B) Who are you writing to? You should have an audience in mind. Quite literally it can be useful to picture this audience. As I write this right now, I am picturing my students at Stonehill. This doesn’t restrict my audience, of course, it just guides my choices as I write and reminds me not to write for my editors.
C) Why are YOU writing this? This rule is much easier for an experienced writer, of course, since you have a better sense of who you are. I can respond to this question: “I have written 9 books on science and religion and am qualified to write on this topic.” (This is a boring response, though.) My actual response for Seven Glorious Days as I was developing the project was more like “I know enough about the Big Bang, astrophysics, geology, solar systems, biochemistry, evolution, human origins, and anthropology to join all these together into a narrative. And I know the Biblical story and rhetoric well enough to make them fit together. If you are a student you might answer this important identity question by noting that you are fully bilingual and so have something to say about languages; or you played Little League for 4 years; or you really love your grandparents; or you almost died in an accident.

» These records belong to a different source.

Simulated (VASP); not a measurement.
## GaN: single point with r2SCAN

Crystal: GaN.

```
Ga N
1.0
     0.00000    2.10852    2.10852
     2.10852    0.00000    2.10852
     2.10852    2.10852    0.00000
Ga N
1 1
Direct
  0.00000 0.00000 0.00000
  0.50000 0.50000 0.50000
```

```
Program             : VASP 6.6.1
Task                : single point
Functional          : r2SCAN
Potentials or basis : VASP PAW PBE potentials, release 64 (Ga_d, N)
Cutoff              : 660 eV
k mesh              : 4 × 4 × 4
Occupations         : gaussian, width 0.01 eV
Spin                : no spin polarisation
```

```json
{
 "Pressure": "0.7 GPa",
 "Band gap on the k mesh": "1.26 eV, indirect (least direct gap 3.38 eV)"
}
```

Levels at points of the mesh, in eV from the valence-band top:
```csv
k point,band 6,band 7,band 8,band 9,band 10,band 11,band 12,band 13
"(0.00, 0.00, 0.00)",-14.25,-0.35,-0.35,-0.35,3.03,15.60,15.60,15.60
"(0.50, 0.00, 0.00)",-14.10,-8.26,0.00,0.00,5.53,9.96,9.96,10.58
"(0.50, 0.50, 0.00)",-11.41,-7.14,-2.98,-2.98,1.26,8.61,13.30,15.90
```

D) What great stories do you have? We have all great stories and sometimes all that is needed is the courage to tell them. Most of us have interesting anecdotes that can bring our writing to life. If you think someone should read your writing, then you should be OK with telling them your stories.
2) Always make a rough draft, from a sketchy outline (which, if I am honest, is often only in my head). Short pieces often don’t need outlines, but 80,000-word books certainly do. I pay close attention to word counts as I write to avoid spending too much time on early topics and running out of space. My current book project has two many words in the first half, so I have some work to do to fix that. Writing too much can be a waste of time but it does give you room to cut weaker material. I pay no attention to mistakes as I go and avoid diversions. I don’t stop for footnotes or fact checking. I make notes to myself: “Find better example,” or “Use a baseball analogy.” I insert ***** for information I don’t have and come back later. The goal is to get your rough draft in place so you can start to think about how it all hangs together. You know, for example, that Abraham Lincoln died, so there is no danger in postponing your visit to Wikipedia until your draft is done. I do the same thing with footnotes, often just putting “get footnote” or “I think there is something in that book by Koestler” where the footnote should be. There is great value in having a completed draft so you can think about your piece as a whole. I find this is also true for a book length draft. Returning to edit the first chapter, after you have written the last chapter, gives you a great perspective on where your project is going.
3) After I have a draft I like, I correct and finish it but I don’t polish it yet because I don’t want to think about polishing prose at the same time I am doing book-keeping: Filling in gaps, getting footnotes, fact checking, looking for detours, etc.
4) Polish the prose. This is the part I like the best—playing with words. I fix boring sentences. I think about ledes. I look for mixed metaphors—“He dove right in and headed down the highway.” I try to eliminate passive voice, which is often hard and sometimes not advisable. I look at my verbs—are they strong? Do they convey the full sense that I want? Are they interesting? Boring is bad. Totally bad. I always look closely at my word count and watch it drop while I polish. Editing often involves nothing more than eliminating waste words. You see the sentence: “After having looked at the first century of American history, I will now attempt to explain why the second century is basically a repeat of the first;” and you gag and change it to “America’s first century is also its second.” The idea is always to help your reader move from one idea to the next without have to pass through thickets of irrelevant prose. I once edited a 10,000-word chapter down to 9000 words without eliminating a single idea.
I should polish this blog some more but I am not going to…I lost 8 pounds so far this year, by the way. Eliminating words is much easier than eliminating pounds.